A fourth consequence follows: Since God was caused by our thinking Him, then He must only be a thought and not a reality, a mere subjective projection of our own ego. Since there is no God to stand in our way we are free to manipulate our bodies, our human nature, according to our own plan. Rather than taking ourselves to be made in the image of God, with all the moral limitations that entails, we believe that we are self-creators with no limit but our own ever-increasing power.

The serpent, the “father of lies,” convinced our first parents that they should be skeptical of the commands and motives of God and to look to themselves for wisdom and truth. The history of salvation culminated with the Incarnation of the Second Person of the Trinity in Jesus of Nazareth who is “the Way, the Truth and the Life.” For the next fifteen hundred years, the Catholic Church embedded that reality into Western Civilization until the intellectual, theological, and political revolutions instigated by Luther, Machiavelli and Descartes. That revolution reintroduced the ancient seduction so that, once again, humanity was hearing that pernicious lie “you will not die, you shall be like God.”
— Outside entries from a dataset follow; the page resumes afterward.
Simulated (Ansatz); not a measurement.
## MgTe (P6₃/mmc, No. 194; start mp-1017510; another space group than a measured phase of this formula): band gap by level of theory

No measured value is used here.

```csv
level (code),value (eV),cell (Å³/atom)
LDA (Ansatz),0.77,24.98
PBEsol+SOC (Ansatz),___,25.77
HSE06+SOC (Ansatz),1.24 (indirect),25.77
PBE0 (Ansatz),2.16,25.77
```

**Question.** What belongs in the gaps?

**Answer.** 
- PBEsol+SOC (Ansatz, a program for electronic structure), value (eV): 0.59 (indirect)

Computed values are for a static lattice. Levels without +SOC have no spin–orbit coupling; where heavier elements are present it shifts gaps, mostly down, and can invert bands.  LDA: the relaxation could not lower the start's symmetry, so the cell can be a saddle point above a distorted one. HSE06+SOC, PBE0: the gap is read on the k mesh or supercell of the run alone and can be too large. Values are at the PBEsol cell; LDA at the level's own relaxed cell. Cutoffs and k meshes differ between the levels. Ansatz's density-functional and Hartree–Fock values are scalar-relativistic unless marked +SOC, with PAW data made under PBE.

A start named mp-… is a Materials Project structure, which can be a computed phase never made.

Cartesian (adjectival form of Descartes) philosophy separated our minds from our bodies, the subjective from the objective, faith from reason, among other things. At the heart of this dualism is Descartes’ faith in doubt. Since we can’t trust what is outside of our minds, we get two approaches to ultimate truth, including God Himself. On the one hand, there are forms of fideism (or faith alone) characterized by a more unreflective, fundamentalist approach to eternal realities and a serious distrust of science and human reasoning, such that God can even appear arbitrary. Adherents of this group include Luther (and many Protestants), Muslims, and even some traditionalist Catholics. On the other hand, there are the rationalists, or the “science alone” crowd characterized by the secular atheism that surrounds us. For most of human history, agnosticism and atheism were considered evidence of a poor intellect, now today’s intellectuals claim these titles as badges of honor. Of course, their methodology has limited “truth” to mathematical and empirical sciences and they altogether deny theology/philosophy a place at the intellectual table.

The Catholic worldview affirms both faith and science/reason as mutually complementary means of accessing the Truth. And when it comes to God, we not only have the revelation of the Christian faith (the Word became flesh) but also the perception of the world around us, which leads us to apprehending the nature of things (natural law) and their Maker.